Put T&T first
Fifty years later, Eric Williams, who was the central figure as Trinidad and Tobago became independent in 1962, is occupying centre stage again, this time in relation to complaints about his absence. The complaints are coming, principally, from the People's National Movement (PNM), the party Eric Eustace Williams founded and led until his death in 1981, after 25 unbroken years as head of a PNM administration.
It cannot fairly be claimed that Dr Williams has been excluded from images, recollections and commemorations connected with this 50th anniversary of Independence. Planning Minister Bhoe Tewarie, the People's Partnership lead planner of the anniversary events, personally attended a PNM-related commemorative event and literally walked the talk that Eric Williams remains a monumental figure in T&T history, whose place and contribution no government of any different party should aim to downplay.

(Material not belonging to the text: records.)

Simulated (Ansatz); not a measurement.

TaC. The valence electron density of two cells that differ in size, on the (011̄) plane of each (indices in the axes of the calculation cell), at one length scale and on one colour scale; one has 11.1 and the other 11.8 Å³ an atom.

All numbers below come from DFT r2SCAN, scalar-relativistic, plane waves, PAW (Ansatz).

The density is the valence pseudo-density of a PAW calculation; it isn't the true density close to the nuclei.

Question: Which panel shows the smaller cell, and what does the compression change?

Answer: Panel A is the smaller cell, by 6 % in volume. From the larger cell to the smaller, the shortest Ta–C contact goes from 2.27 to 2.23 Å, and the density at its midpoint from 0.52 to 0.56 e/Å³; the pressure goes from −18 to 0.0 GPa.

For its part, the PNM, which opted for its own mirror-image exercise, including a flag-raising on Thursday night at party headquarters at Balisier House, has expressed dissatisfaction with the play given to Eric Eustace Williams in the official programme.
The feeling is inescapable, however, that since the PNM has not noticeably cherished Dr Williams' legacy, even downplaying his memory in its own 2006 50th anniversary event, it is seeking, with its new-found enthusiasm for its founder on this auspicious occasion, to score political points today.
As stated in this space on Thursday, "We wish that the Government had seen the wisdom of putting the planning of the Jubilee celebration into the hands of an independent national committee, reaching across social divides in ensuring broad participation in designing a truly national celebration. Instead, we have got yet another event managed by centralised government resulting, inevitably, in political one-upmanship."
In spite of that, if only for this momentous period in the country's history, all differences should have been shelved and the politicians, no matter their party ties, could have joined ordinary citizens in presenting a unified face, displaying a level of maturity as expected at the age of 50.
"There are certain things within the country where we have to put country first, whatever the occasion may be," stated Harrypersad Maharaj, president of the Inter-Religious Organisation, commenting on the current bickering between personalities in the ruling People's Partnership and the opposing PNM.
He also raised the matter of the absence of Opposition Leader Keith Rowley from last Sunday's National Day of Prayer, along with other Members of Parliament. "You're talking about prayer for the nation and there is fighting about politics," said the IRO president.
But, in a further demonstration that the men and women in the street have no problem when it comes to national unity and putting the country first, people came out in their numbers to celebrate Trinidad and Tobago's 50th anniversary of Independence both at the function at Woodford Square on Thursday night and at the military parade at the Queen's Park Savannah on Friday morning.
They also lined the streets of Port of Spain as the various arms of the protective services made their way out of the Savannah, showing that John and Jane Public's loyalty is to T&T.
We wonder if the same could be said for the politicians who, time and time again, cannot put their petty differences aside, no matter the occasion.